Day 2 had one more forum, ‘The Collectors’, which was very aptly attended by our very own Serby from Weird & Retro. The last of the Gamemasters Forums featured a panel of international guests from a broad spectrum within the games industry to discuss the nature of not only collecting, but also the preservation of video games and gaming culture.
With the introductions and pleasantries aside, the forum kicked off with Dr Melanie Swalwell interviewing Warren Spector on the general aspect of collecting. In this candid interview, Mr Spector covered a wide range of topics including; his vast collection, how he came to won what he does, difficulties in preserving and obtaining material, and so forth.
Now I thought I was bad with not being able to park my car in our garage due to it being filled with my video game collections, but Warren had to purchase a house next door in order to accommodate his vast collection, turning it into an art museum. In any case, if there was one thing I took away from all this it’s the Collyer brothers! The story of two old NY brothers/collectors/hoarders who ended up dying in their home from the very booby-traps they set to prevent looters from stealing their goods. (go on, wiki it! You know you want to ;))
Next the curator and academic Helen Stuckey took the floor with a look into the preservation of video games and the difficulties encountered in doing so. These difficulties being not only of the legal variety, but also on a more personal level. For example, as fan knowledge is based on the users actual experience, how can you adequately preserve this aspect along with the game? She brought up many interesting points that people may not necessarily give thought to. It was also interesting to hear of all the obstacles that are encountered in trying to collect and display items of a copyrighted nature, which leads us to our next guest speaker.

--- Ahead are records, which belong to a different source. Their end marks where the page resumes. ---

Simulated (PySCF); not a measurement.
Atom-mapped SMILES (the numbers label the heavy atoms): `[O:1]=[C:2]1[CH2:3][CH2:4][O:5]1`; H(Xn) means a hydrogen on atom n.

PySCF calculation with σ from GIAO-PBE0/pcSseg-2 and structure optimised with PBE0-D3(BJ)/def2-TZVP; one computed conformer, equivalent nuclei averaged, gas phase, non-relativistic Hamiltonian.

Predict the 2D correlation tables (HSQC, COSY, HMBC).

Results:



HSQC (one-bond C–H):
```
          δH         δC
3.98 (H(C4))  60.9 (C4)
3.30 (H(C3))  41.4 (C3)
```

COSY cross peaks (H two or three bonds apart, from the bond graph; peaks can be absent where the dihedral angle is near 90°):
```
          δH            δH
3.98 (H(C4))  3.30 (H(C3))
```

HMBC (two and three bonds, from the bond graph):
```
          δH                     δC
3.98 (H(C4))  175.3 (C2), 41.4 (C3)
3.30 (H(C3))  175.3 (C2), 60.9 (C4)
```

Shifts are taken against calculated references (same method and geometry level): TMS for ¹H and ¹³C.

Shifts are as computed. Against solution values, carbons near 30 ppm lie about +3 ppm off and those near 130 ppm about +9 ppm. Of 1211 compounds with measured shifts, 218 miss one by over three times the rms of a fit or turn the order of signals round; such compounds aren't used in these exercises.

Susan Corbett, from Victoria University of New Zealand, gave a presentation on copyright law and video games. For me this was the most interesting presentation of the day as I, like many collectors, would not have gone into the fine details of the law when it comes to collecting. Assuming you purchase originals and don’t pirate your software all is good, right? Wrong. Susan explored a wide range of legal ramifications when it comes to copyrights and video games.
Things to consider include: cultural heritage implications – not only to get access to but also the preservation of, orphans (ie: were the original copyright holder is unknown or lost), public archiving, and many more. Expanding on this there’s also the case of government vs rights holders, fake orphans, and numerous other roadblocks along the way. The urgency of digital heritage preservation was brought home with the examination of physical fragility, obsolete platforms and operating systems. These points and countermeasures were in turn elaborated on by Dr. Winfried Bergmeyer, our final presenter.
Dr Bergmeyer of the Berlin Computerspielemuseum further discussed the importance of archiving and preserving video gaming history and showed us a glimpse of how that is currently being done via a video tour of the amazing Computerspielemuseum in Germany. While being a purist and never giving in to emulation myself, for the first time I found the case of emulation to be a worthy one. Due to the fragile nature of old media, the museum implicated a great emulation project in order to facilitate universal access the cultural heritage that are video games.
The forum finished with a Q&A session in which all four speakers participated; there was also an opportunity to get autographs.
Overall it was a very enlightening forum with many issues raised that I, and possibly other collectors in attendance, wouldn’t have given much thought to. I noticed that the event was being filmed and I hope to be able to view the recording. If you have a chance to see it yourself I highly recommend it (if attained by legal means of course).